The United States District Court for the Eastern District of Pennsylvania recently enforced a non-compete clause in a franchise agreement and granted a franchisor a preliminary injunction against its former franchisee. The court noted that Pennsylvania law recognizes that a franchisor has a legitimate business interest that can be protected by a non-compete clause, and that there was adequate consideration for the non-compete clause in that the clause was entered into as a condition of the franchise relationship. The court then analyzed if the non-compete clause was “reasonably limited in both time and territory.” The non-compete clause at issue had a duration of two years and the geographic scope of the clause was limited to ten miles from the perimeter of the franchisee’s former territory or the territory of any other franchisee.

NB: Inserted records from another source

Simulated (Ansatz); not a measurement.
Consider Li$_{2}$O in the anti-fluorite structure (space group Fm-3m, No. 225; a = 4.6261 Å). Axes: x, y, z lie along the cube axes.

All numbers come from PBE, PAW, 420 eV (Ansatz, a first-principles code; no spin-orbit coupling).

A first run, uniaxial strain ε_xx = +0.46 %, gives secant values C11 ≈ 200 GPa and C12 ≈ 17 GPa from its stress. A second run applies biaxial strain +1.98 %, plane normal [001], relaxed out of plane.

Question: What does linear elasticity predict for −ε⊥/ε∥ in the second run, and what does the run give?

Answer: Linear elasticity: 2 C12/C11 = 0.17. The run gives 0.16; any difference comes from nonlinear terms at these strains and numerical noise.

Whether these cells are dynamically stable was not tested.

The court found that a two-year restriction was enough time for the franchisor to protect its legitimate business interest. The court further found that ten miles was a reasonable geographic limit because ten miles was the approximate distance a customer is willing to travel for the franchisor’s products. The court held that the franchisee was violating the non-compete clause by operating a business similar to franchisor’s business in the same location where the franchisee previously operated his franchise business. The court also noted that a franchisor’s business reputation is irreparably harmed when a former franchisee continues to operate at a franchise location after the expiration of a franchise agreement in violation of a non-compete clause.
Non-compete clauses can be a powerful way for franchisors to protect their legitimate business interests and to prevent former franchisees, who have access to a franchisor’s confidential and proprietary information, including product preparation, assembly techniques, sales techniques, merchandising and display techniques, and business and management practices, from infringing upon those legitimate business interests. A franchisor, however, should be cautious when including non-compete clauses in franchise agreements because each state’s laws are different when enforcing such provisions. It is important that franchisors consult with their legal counsel to determine the enforceability of any non-compete clauses contained in franchise agreements, which would include the state’s law regarding reasonableness of the duration and geographic scope of the non-compete clause. The case is Soft Pretzel Franchise Systems, Inc. v. Taralli, Inc., Civil Action No. 13-3790, 2013 WL 5525015 (E.D. Pa. October 4, 2013).